It doesn't have the best revenue model and it hasn't fixed the fundamental gender imbalance problem yet.
These two problems have the same solution: charge men for membership, women join for free. Every college keg party has figured this out, I'm surprised online dating sites haven't.
Dating sites run on the network effect: they are useful in proportion to the number of people on them. If they charge money for members, they will have less people on them. Therefore someone interested in a dating website should join one (or more) that don't cost anything. Oh, and they are less likely to be scams that way too.
But the quality of dating sites matters too: is a site with 1,000 flakes or 200 people seriously looking for a date better? One thing that charging, even very small amounts, can do is weed out people who don't care. For example, Love Lab: http://thestranger.selectalternatives.com/gyrobase/Personals... through Seattle's The Stranger seems to work pretty well because a) it's already oriented in the community and b) charges, which keeps out spammers and flakes.
You might be right, but I 'm not sure which element is more important: sheer numbers or the quality of the people who have joined.
On a site that men pay but women join for free you're going to find a lot of women who expect men to pay for everything for them, and the only men on that site are going to be the kind who expect to get what they pay for.
Now, I'm not saying there's anything wrong with that, everyone's a grownup after all. But that isn't the demographic that match.com et al are after - they measure their success in how many marriages they produce. Marriage-oriented people are also more likely to be at the point in their lives where they have money to spend to, they're a highly desirable market.
How do you define quality? What you look for in a date might be different from what I look for or what someone else looks for. In fact, it probably is.
The more people on the site who live near to a user, the more likely that user is to find someone compatible with them.
Having said that, "quality" might be important if it's a way of making it likely that users are more compatible with other users, e.g. religious-minded people who want to marry within their religion.

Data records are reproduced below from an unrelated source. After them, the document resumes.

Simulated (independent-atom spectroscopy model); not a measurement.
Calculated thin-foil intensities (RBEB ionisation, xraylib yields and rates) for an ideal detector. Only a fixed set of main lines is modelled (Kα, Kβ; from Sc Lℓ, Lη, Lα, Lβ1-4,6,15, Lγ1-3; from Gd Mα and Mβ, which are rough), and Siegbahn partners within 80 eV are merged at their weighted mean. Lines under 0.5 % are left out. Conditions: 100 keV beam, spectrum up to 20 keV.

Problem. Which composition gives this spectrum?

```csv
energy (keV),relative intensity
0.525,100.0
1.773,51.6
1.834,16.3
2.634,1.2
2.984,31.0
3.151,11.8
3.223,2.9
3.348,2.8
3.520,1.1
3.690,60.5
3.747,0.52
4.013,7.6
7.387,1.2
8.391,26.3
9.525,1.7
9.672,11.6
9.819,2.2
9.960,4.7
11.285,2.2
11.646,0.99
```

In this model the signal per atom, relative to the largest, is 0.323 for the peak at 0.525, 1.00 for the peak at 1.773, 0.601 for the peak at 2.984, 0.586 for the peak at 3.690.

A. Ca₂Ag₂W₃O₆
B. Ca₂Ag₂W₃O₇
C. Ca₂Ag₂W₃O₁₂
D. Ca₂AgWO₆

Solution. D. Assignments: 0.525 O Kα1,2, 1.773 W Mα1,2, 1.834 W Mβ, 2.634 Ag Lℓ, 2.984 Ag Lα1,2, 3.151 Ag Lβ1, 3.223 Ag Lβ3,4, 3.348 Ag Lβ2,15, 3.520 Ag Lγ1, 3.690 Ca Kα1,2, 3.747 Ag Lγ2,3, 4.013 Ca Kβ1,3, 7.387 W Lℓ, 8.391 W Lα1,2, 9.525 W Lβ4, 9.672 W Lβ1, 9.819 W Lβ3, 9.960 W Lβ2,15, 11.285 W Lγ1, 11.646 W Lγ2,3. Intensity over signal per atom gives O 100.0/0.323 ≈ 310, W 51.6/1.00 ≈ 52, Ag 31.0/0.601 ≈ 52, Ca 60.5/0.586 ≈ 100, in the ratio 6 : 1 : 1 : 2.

For the heterosexual use case (90-95% of use cases?) the network effect is a two-variable problem. You have to consider not only the number of eligible mates but also the sex ratio, since the sex ratio affects your odds-per-eligible-mate. If there's more men than women on the site, after a certain point the network effect for men actually gets worse as more men join.
It's not that great for women, either, since they're overwhelmed with contact by large numbers of men.
I dunno - bars/clubs haven't really solved this either. Sure yeah, you have things like no cover for women, but where I am the ratio is still not too awesome.
This hasn't really stopped men from trying, though. The gender ratio doesn't have to be perfectly balanced, all is has to be is not ludicrously out of whack.
Clubs can't programmatically adjust rates based on the current balance, though. The best they can do is have bouncers to filter the quantity and quality of men they let in. A bouncer can be pretty clever but there's room for an algorithm to do well too ;)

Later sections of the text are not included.